McGregor cops UFC title with single punch
LAS VEGAS – Conor McGregor backed up every word he ever said to Jose Aldo with one spectacular punch.
McGregor stopped Aldo with a left hand to the jaw just 13 seconds into the first round Saturday night, claiming the undisputed featherweight title at UFC 194.
McGregor (19-2) finished the fight with an electrifying exchange shortly after the opening bell, slipping Aldo’s lead right and cracking the champ with his formidable punching power.
Aldo (25-2) actually finished his punch and hit McGregor with a left, but the champ fell senseless to the ground. McGregor pounced, only to be pulled off in his fifth consecutive knockout victory.
“What I say happens, happens,” McGregor said. “There is no doubt now.”

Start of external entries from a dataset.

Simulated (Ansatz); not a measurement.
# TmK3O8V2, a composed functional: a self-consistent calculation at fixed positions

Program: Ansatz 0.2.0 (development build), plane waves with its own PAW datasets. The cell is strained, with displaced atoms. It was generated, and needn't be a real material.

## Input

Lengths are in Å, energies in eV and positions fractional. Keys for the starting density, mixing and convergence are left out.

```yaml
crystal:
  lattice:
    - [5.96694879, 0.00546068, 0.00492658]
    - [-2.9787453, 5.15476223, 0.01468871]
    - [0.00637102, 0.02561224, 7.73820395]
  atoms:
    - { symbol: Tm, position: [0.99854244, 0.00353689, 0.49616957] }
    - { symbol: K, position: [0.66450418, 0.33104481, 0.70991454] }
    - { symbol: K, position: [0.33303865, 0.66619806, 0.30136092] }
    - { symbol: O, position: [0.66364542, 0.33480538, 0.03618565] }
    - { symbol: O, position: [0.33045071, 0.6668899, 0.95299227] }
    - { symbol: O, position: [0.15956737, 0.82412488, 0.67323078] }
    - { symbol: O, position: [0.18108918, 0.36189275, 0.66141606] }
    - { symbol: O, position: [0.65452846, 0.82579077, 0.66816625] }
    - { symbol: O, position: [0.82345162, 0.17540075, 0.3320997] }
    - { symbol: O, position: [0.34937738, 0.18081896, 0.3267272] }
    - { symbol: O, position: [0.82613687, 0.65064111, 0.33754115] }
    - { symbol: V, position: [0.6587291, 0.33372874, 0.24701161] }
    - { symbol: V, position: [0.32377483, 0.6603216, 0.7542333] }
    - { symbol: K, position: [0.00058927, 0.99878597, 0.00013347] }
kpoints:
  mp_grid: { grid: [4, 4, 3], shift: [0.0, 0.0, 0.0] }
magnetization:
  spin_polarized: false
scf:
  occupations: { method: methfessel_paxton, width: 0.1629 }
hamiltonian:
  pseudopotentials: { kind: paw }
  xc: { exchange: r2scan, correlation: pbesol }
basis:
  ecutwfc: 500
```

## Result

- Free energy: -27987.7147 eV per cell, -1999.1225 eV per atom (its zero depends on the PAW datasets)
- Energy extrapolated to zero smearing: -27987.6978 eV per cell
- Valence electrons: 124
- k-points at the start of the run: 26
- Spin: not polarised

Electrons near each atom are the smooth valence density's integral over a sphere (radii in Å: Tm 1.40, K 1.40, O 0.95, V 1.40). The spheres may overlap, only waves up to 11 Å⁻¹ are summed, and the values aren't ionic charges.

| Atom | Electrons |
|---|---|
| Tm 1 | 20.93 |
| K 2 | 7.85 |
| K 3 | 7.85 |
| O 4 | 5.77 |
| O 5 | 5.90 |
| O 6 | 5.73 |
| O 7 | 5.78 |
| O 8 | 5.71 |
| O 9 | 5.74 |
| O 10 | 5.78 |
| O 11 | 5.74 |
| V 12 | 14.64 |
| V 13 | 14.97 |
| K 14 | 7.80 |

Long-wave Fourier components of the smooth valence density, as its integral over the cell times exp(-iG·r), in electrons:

Aldo had won 18 consecutive fights over the last 10 years, but not even the only previous 145-pound champion in UFC history could survive McGregor.
The loquacious Irish brawler goaded Aldo throughout the promotion of their delayed bout, only to earn a victory that was even more dramatic than he predicted. McGregor’s victory was the fastest title fight in UFC history, surpassing Ronda Rousey’s 14-second win over Cat Zingano at UFC 184 in February.
“Jose was a phenomenal champion. He deserved to go a little bit longer, but I still feel at the end of the day, precision beats power and timing beats speed,” McGregor said.
Luke Rockhold also claimed the UFC middleweight title with a bloody fourth-round stoppage of previously unbeaten champion Chris Weidman in front of a frenzied crowd at the MGM Grand Garden Arena.
But the sellout crowd was packed with thousands of screaming Irish fans who traveled to see whether their braggadocious countryman could back up his talk. The fans celebrated long after McGregor left the cage, singing and carousing and forming a lengthy conga line.
McGregor, a former plumber who was fairly late to take up mixed martial arts as a career, has won 15 consecutive fights since November 2010 while building an international celebrity on his combination of MMA skill and verbal dexterity. He is 7-0 in UFC bouts, stopping all but one opponent with his vaunted punching power.
McGregor picked one of the UFC’s most daunting targets in Aldo, who had made seven consecutive title defenses. The Irishman targeted the imperious Brazilian champion with a steady stream of trash talk and entertaining antics, infuriating Aldo while making himself into a pay-per-view draw and the UFC’s second-biggest star behind Rousey.